The extra films on this set were all fascinating for their highly unorthodox usage of the Alice story for their own ends! The 1903 Alice In Wonderland is interesting to see though very episodic and there doesn't seem to be much of a cause and effect on any of Alice's actions which makes it play very much like a series of moving illustrations of significant scenes - no particular 'dream logic' seems in evidence and no attempt at trying to move Alice flowingly from one place to another, instead once the meat of the scene has been completed there is a fade out and the next scene starts. Perhaps this is why the best scene of the film is the final one in which there is the parade of cards (a bunch of children in the costumes, who appear to be having the best time in the film - and who wouldn't be having fun getting to dress up and parade for the film camera!), Alice bopping the executioner and then after being chased offscreen (with one of the smallest children/playing cards bringing up the rear in an extremely cute manner!), waking up on the riverbank. There is at least some developing action here, rather than just a tableau that presents an image that goes nowhere, as in the previous scenes.

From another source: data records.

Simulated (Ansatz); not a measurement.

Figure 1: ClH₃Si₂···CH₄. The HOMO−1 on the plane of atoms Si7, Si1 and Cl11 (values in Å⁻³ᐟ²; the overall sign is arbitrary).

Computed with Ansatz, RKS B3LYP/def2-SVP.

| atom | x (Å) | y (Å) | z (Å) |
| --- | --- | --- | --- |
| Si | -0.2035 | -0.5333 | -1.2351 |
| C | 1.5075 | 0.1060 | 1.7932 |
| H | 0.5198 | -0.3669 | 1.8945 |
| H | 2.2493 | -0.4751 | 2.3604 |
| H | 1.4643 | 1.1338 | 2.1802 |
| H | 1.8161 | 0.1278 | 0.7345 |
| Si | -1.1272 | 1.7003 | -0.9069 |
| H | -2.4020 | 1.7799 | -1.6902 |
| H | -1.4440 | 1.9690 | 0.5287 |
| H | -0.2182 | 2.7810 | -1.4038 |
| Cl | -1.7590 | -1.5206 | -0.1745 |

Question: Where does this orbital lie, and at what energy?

Elsie and the Brown Bunny (aka the Bournville Chocolate promotional film, although whether the company had intended to suggest that their chocolates have a knock-out gas, hallucenogenic trip-like effect on children might be debatable!) is quite strange. I can see what they were trying to do in trying to suggest, in the oppressively whimsical manner of Disney in future years, that their factories were literal wonderlands of joy, happiness and constant supplies of chocolate (though Elsie doesn't seem to get any free samples on her tour!) rather than oppressive, micro-managed production lines, but Alice In Wonderland seems entirely the wrong story to use in this manner. Alice in Wonderland is all about over-arching institutions with arcane rules being systematically dismantled by one precocious little girl who both doesn't understand, and refuses to play by, the rules. Turning that character into corporate shill Elsie, marvelling with wide-eyes at the leisure grounds on which presumably all employees have to do company mandated strict exercise regimes (to work off all the chocolate they eat, I presume!) and taking trips with the 'Brown' Rabbit on the company boat and steam engine (I kept hoping whenever Elsie asked the Rabbit in the intertitles if he could really punt on the river or drive a train, that the rabbit had given the muffled response "Not in this bloody restrictive costume, I can't!" No wonder the rabbit faints on the lawn of the factory once they get to their destination - the poor actor must have been exhausted!) to show off their limitless resources just felt wrong-headed in so many ways.

It was a very amusing film though! I wonder what all those women shown in one shot at the factory must have thought at the concept of a version of Alice in Wonderland being set in their place of work! As long as the kid wakes up and keeps stuffing her face with chocolate, and therefore everyone still in business supplying her with the wonderously addictive cocoa product, they could live with it I suppose!

Alice In Label Land is a much more appropriate use of the source material to describe how new regulations about the labelling of food are going to affect people. In this case it seems as if the film is directed at housewives, just to provide the basic information to look out for on their weekly shop, which lets the film poke some wry fun at overly bureaucratic legalese of government departments (with the usual inference that this whole new layer of extra legalese is going to finally make things more understandable for everyone!), as well as the final broadside at the ungrateful members of the family back home (portrayed in the form of the Mad Hatter's Tea Party) who, even though everything is properly and clearly labelled, will still complain about the food you put in front of them. Housewives of Britain - we salute your attempts to bring sanity to a crazy country even while being assailed on all sides by incomprehensibility and ungratefulness! You go girls and continue toiling on in your thankless roles, knowing the COI are standing behind you all the way!

I'm rather unqualified to talk much about the Quay Brothers animations for the two His Name Is Alive music videos. I loved the image in Are We Still Married? of Alice (seen from the knees down until the striking final push into the face) shifting up and down on her feet with the cute rabbit starting off by mimicing her at first and then having a kind of fight with the ping pong ball - is the rabbit trying and failing to prevent the ball from reaching the door handle and setting off the ominous figure tapping at the door trying to get at her, or is he just curious of what is outside?

In Can't Go Wrong Without You? there is a fascinating use of drips of blood which could be from a cut or the onset of Alice's womanhood set against a caged egg (potential new life?) with the rabbit as a guardian against another frightening figure peeping through a series of keyholes (a little Cocteau-esque) this time. Ending with the rabbit looking through a keyhole in that back of Alice's ankle, it feels like a poetically coded interior examination of strange, roiling adolescent emotions that is very difficult to describe with any clarity (is Alice doing her back and forth feet rocking on a pair of scales this time suggestive of the girl having a weight problem, or latent eating disorder? Or is that putting too coherent an interpretation on it?(!)) I really loved the cute way the rabbit waggled its ears in both of the music videos though!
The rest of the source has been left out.